This is another blog about Raspberry PI, and today I want to show how I did a simple Kafka cluster demo using Sense Hat & GFX Hat.

If you’re not familiar with Kafka, I suggest you have a look at my previous post What is Kafka? before, and you can have a look at how I created the Kafka cluster here.

The Sense HAT is an add-on board for Raspberry Pi, tha has an 8×8 RGB LED matrix, a five-button joystick and includes the following sensors: Gyroscope, Accelerometer, Magnetometer, Barometer, Temperature sensor and Relative Humidity sensor.
You can learn more about Sense hat in my previous blog.

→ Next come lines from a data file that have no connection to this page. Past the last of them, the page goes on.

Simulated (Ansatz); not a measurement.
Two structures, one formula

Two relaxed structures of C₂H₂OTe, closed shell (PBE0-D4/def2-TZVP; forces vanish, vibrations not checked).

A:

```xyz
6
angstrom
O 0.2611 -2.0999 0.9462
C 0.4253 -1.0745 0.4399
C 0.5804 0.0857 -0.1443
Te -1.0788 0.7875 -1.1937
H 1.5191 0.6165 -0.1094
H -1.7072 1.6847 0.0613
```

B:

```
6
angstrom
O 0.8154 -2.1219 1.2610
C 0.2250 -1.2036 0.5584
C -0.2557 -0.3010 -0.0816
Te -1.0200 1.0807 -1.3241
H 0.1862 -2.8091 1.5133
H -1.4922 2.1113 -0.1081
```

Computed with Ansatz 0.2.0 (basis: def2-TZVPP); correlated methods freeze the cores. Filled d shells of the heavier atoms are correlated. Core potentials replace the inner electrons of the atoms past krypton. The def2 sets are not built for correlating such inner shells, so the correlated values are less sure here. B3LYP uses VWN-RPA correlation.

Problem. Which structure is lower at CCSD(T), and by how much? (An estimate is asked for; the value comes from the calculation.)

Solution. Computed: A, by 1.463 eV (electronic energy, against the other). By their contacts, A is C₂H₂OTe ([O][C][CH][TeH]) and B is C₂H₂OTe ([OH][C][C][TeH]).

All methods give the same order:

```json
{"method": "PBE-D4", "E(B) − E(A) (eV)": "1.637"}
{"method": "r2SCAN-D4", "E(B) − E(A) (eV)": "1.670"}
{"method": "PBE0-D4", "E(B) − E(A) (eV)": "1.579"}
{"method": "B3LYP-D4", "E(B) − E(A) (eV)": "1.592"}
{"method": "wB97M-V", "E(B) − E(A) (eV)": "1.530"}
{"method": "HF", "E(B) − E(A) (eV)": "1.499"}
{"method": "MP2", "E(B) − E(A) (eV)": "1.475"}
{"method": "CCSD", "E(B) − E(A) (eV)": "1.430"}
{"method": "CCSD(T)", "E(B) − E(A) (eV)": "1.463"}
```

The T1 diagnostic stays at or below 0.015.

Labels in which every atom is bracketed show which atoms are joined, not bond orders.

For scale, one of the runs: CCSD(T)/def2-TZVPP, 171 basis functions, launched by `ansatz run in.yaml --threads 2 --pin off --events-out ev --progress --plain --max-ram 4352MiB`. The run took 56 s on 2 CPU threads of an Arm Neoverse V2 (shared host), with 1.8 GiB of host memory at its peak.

The GFX HAT is an add-on board for Raspberry Pi, tha has a 128×64 pixel, 2.15″ LCD display with snazzy six-zone RGB backlight and six capacitive touch buttons. GFX HAT makes an ideal display and interface for your headless Pi projects.
You can learn more about GFX hat here and check the API here.

The idea here is to focus on scenarios where the Kafka clients and the Kafka brokers are running on the edge. This enables edge processing, integration, decoupling, low latency, and cost-efficient data processing.

Edge Kafka is not simply yet another IoT project using Kafka in a remote location. Edge Kafka is an essential component of a streaming nervous system that spans IoT (or OT in Industrial IoT) and non-IoT (traditional data-center / cloud infrastructures).

Multi-cluster and cross-data center deployments of Apache Kafka have become the norm rather than an exception. A Kafka deployment at the edge can be an independent project. However, in most cases, Kafka at the edge is part of an overall Kafka architecture.
Apache Kafka is the New Black at the Edge in Industrial IoT, Logistics, and Retailing

https://www.kai-waehner.de/blog/2020/01/01/apache-kafka-edge-computing-industrial-iot-retailing-logistics/

Idea

A Raspberry Pi 2 nodes Kafka cluster, with a Micronaut Kafka producer that gets sense hat data and a Quarkus Kafka consumer that puts the result in a REST that GFX Hat reads using python API.

The Micronaut producer gets the Sense Hat humidity, pressure, and temperature values and sends it to a Kafka topic.

The Quarkus consumer reads a Kafka topic and generates a REST interface with the last topic value. I used the GFX Hat to display the result.

You can get the full Micronaut Kafka Producer code on my GitHub.
You can get the full Quarkusl Kafka Consumer code on my GitHub.

Results

Kafka is a great solution for the edge. It enables deploying the same open, scalable, and reliable technology at the edge, data center, and the cloud. This is relevant across industries. Kafka is used in more and more places where nobody has seen it before. Edge sites include retail stores, restaurants, cell towers, trains, and many others.